Dollar rate inflation generally stands for a sustained increase in the dollar rate. A depression, on the flip side, is a sustained long-term downturn in economic activity in one or more economies. The rise of dollar rate inflation and the depression of the economy together is capable of an inevitable change.
The repercussions an inflation has on the time value of money is defined as it decreases the value of a dollar over time. The time value of money is a concept that describes how the money available to you today, is worth more than the same amount of money at a future date.
“Inflation increases the price of goods and services over time, effectively decreasing the number of goods and services can buy with a dollar in the future as opposed to a dollar today,” said a Finance Expert when asked about currency inflation. “In the parallel market today, the dollar range in the Maldives fluctuates between USD1= MVR17 – MVR18.5.”
The owner of a garment shop in Hulhumale’ told: “it is exhausting to get US dollars and he recently bought USD 1000 at the rate of MVR.17.50 per USD.”

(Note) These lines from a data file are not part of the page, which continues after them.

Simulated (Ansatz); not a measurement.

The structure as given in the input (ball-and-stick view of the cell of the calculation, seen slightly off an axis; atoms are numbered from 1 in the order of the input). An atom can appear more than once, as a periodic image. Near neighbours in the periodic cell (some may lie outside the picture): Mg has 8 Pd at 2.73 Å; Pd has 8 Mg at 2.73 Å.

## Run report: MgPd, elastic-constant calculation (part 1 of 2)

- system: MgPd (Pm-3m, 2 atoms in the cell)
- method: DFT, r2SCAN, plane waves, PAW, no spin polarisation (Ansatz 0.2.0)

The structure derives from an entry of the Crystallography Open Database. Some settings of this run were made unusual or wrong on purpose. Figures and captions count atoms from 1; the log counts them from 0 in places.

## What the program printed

Why Might the Dollar Rate Inflate?
According to a professional working in the finance industry for over 10 years, “demand can rise because consumers have more money to spend. More spending increases inflation, in particular, higher consumer confidence. When wages are steady or rising, and unemployment is relatively low, inflation is likely to rise. As well, manufacturers are likely to raise prices if consumers are willing, or capable, of spending more.” This is one side of dollar inflation.
“Then there’s the supply side. Lower supply can drive down demand, pushing prices higher. A decline in supply can happen for a number of reasons, such as disasters that disrupt the supply chain or manufacturers’ capabilities.”
The rate of inflation in a country can have a major impact on the value of the country’s currency and the rates of foreign exchange it has with the currencies of other nations. Especially for a country like the Maldives, which depends mostly on the income generated from Tourism. “A stable route for dollar inflow can perhaps solve the impacts our economy might face due to currency inflation”
Experts from the field and monetarists believe in certain policies to control and solve currency inflation. Monetarists argue there is a close link between the money supply and inflation, therefore controlling money supply can control inflation. Second, up comes, Policies to increase the competitiveness and efficiency of the economy, putting downward pressure on long-term costs. “Trying to control wages could, in theory, help to reduce inflationary pressures” mentions a finance expert when asked about simple solutions that could control inflation.
Often inflation is caused by persistent uncompetitiveness and rising costs. Supply-side policies may enable the economy to become more competitive and help to moderate inflationary pressures.